A SIMPLE IRA gives small businesses and self-employed individuals an easy way to offer a retirement plan without the higher costs or complex rules of a 401k. It has lower contribution limits, but it’s straightforward to manage and offers meaningful tax benefits.
Here’s a breakdown of how much employees and employers can contribute for 2025.
SIMPLE IRA Contribution Limits
A SIMPLE IRA gives both employees and employers the chance to save for retirement. Employees can make salary-reduction contributions—either pre-tax or, if the plan allows, Roth contributions. Employers are also required to contribute each year, either through matching or nonelective contributions.
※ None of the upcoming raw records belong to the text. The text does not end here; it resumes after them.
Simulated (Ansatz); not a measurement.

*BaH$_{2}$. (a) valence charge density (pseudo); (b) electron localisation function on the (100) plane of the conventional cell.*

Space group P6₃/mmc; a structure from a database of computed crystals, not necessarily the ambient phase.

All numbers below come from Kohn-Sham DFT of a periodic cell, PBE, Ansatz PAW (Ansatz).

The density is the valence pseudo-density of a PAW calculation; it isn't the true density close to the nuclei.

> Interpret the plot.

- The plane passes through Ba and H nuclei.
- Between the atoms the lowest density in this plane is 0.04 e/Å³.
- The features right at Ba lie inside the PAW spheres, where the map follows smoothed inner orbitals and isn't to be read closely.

Employee Contribution Limits for 2025
✅ Salary Reduction Limit: $16,500
✅ Catch-Up for Age 50+: Additional $3,500, for a total of up to $20,000
✅ Special Age 60–63 Catch-Up (SECURE 2.0): $5,250 instead of $3,500, if your plan adopts this feature
401k Comparison
For 2025, the elective deferral limit for a 401k, 403b, or 457b is $23,500. The catch-up for those age 50+ is $7,500, and the special age 60–63 catch-up is $11,250 if allowed by the plan.
Contributing to Both a 401k and a SIMPLE IRA
You can participate in both during the same year, but your combined elective deferrals across all plans cannot exceed $23,500 in 2025 (or $31,000 if age 50+). Within that total, your SIMPLE IRA contributions are limited to $16,500 plus the applicable catch-up amount.
Employer Contribution Options for 2025
Employers must make contributions each year, choosing between two methods:
✅ 2% Nonelective Contribution: 2% of each eligible employee’s compensation, up to a compensation cap of $350,000.
✅ 3% Matching Contribution: Match up to 3% of each employee’s compensation (not limited by the compensation cap).
All employer contributions are tax-deductible and become immediately 100% vested for employees.
Mandatory Employer Contributions
Employer contributions are required every year under a SIMPLE IRA. Even during slow business years, contributions must still be made for all eligible employees.
Employers can temporarily lower the match below 3% (but not below 1%) for up to two out of five years, as long as they provide advance notice. This flexibility can help small businesses manage cash flow without losing plan compliance.
Are Contributions Tax Deductible?
A SIMPLE IRA can provide valuable tax advantages for both employees and employers. The type of contribution determines how the tax benefits apply.
✅ Employee Contributions:
Pre-tax salary-reduction contributions lower your taxable income for the year. If your plan allows Roth SIMPLE contributions, those are made with after-tax dollars and are not deductible.
✅ Employer Contributions:
All employer contributions, whether matching or nonelective, are tax-deductible to the business and are immediately 100% vested for employees.
Is a SIMPLE IRA Right for You?
A SIMPLE IRA can be a practical choice for small businesses that want to offer employees a retirement plan without the higher costs and paperwork of a 401k. It typically works best for companies with a stable workforce and consistent annual income, since employer contributions are mandatory each year.
If you’re self-employed or manage a small team, it could be worth comparing a SIMPLE IRA with a Solo 401k or SEP IRA. Each plan has unique benefits and flexibility around contribution limits, taxes, and participation rules. Exploring these options early can help you find the structure that aligns best with your business goals and retirement savings needs.